Day lots of coffees from producers all over Cajamarca were purposefully blended together based on cup profile, one typical of the region. All of the day lots come from the early part of the harvest in high altitude areas, which were processed and dried on the producers’ farms.
Most producers in Northern Peru have their own hand pulping machine and fermentation tank where they process the coffee, before drying it on their patio or raised beds. Once the coffees have been processed, farmers deliver them as parchment to the Falcon warehouse in Jaen, where they are graded, analysed for moisture content, roasted and cupped.
This lot is a blend of lots from the end of the harvest and is named after the micro region that it comes from.
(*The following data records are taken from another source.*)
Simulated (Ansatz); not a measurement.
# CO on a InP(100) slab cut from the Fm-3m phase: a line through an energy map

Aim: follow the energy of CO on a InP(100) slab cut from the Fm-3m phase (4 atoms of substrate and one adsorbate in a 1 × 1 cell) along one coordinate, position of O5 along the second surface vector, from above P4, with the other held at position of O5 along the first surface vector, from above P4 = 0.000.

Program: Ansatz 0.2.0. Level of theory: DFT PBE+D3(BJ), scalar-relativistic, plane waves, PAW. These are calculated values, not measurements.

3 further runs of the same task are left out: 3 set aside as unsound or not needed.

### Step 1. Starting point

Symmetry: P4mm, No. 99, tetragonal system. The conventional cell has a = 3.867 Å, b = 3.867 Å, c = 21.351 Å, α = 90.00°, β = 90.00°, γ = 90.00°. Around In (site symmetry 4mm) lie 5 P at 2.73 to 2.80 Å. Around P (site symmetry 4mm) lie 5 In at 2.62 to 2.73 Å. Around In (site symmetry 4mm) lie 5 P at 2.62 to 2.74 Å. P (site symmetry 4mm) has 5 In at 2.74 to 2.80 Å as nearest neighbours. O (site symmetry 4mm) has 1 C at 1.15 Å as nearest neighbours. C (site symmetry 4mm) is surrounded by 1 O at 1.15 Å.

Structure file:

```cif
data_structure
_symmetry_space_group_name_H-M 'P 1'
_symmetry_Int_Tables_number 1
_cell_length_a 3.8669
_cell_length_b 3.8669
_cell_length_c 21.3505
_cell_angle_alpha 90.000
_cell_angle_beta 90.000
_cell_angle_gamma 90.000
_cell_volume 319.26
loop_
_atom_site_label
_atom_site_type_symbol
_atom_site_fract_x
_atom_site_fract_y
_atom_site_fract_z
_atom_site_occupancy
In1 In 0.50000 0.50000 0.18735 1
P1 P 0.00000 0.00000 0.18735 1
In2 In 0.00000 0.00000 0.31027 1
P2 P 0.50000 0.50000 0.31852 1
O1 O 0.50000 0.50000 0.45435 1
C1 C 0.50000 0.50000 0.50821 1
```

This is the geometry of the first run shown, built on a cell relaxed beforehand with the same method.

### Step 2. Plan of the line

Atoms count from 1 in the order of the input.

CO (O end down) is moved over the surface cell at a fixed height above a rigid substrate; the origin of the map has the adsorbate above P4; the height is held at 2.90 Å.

Falcon have been working in Northern Peru for several years, buying speciality coffee from cooperatives and associations with whom we have built lasting relationships. Whilst a lot of the arrival quality we have seen in previous seasons has been good, we have struggled to impact upon that quality or make improvements in the supply chain as much as we would like.
More importantly, the premiums we had been paying for quality rarely makes it directly back to producers, something we have had very little control over in previous years. In Peru, like some other origins, coffee farmers are sensitive to market changes and often lack basic training and the incentive to produce higher qualities of coffee, as premiums often don’t materialise. For these reasons we decided we needed to change the way we buy coffee in Peru and work directly with producers, allowing us to control and improve upon the existing quality and have full financial traceability.
Ensuring these two factors would help us to pay higher prices for the coffees and make sure that producers received a fair price for the coffee they delivered to us, above the market price. In order to do this, we set up a warehouse in Jaen and started to buy in parchment directly from producers. The Cajamarca region holds a lot of potential for quality coffee, with ideal growing conditions and great varieties, but quality is often lost in picking, processing and drying, with producers lacking infrastructure and knowledge. The most vulnerable producers are those that are unassociated – those who aren’t members of a cooperative, association or organisation – and they represent 75% of producers in Northern Peru. These producers don’t have access to training sessions or premiums for quality or certifications, and their income is totally dependent on the market price.
Often, local aggregators – a buyer who lives in the same area – will come to the farm or house of a producer and buy their coffee for cash before selling it on; in some cases, directly to an exporter or more often to other traders and middlemen. This results in the producer being paid very little for their coffee and a lot of quality coffee is lost. This shift in approach to sourcing will allow us to forge long term relationships directly with farmers, improve the coffee quality we can offer from these areas and increase producer household income through access to quality premiums. We now have over 438 registered farmers across the San Ignacio and Jaen provinces.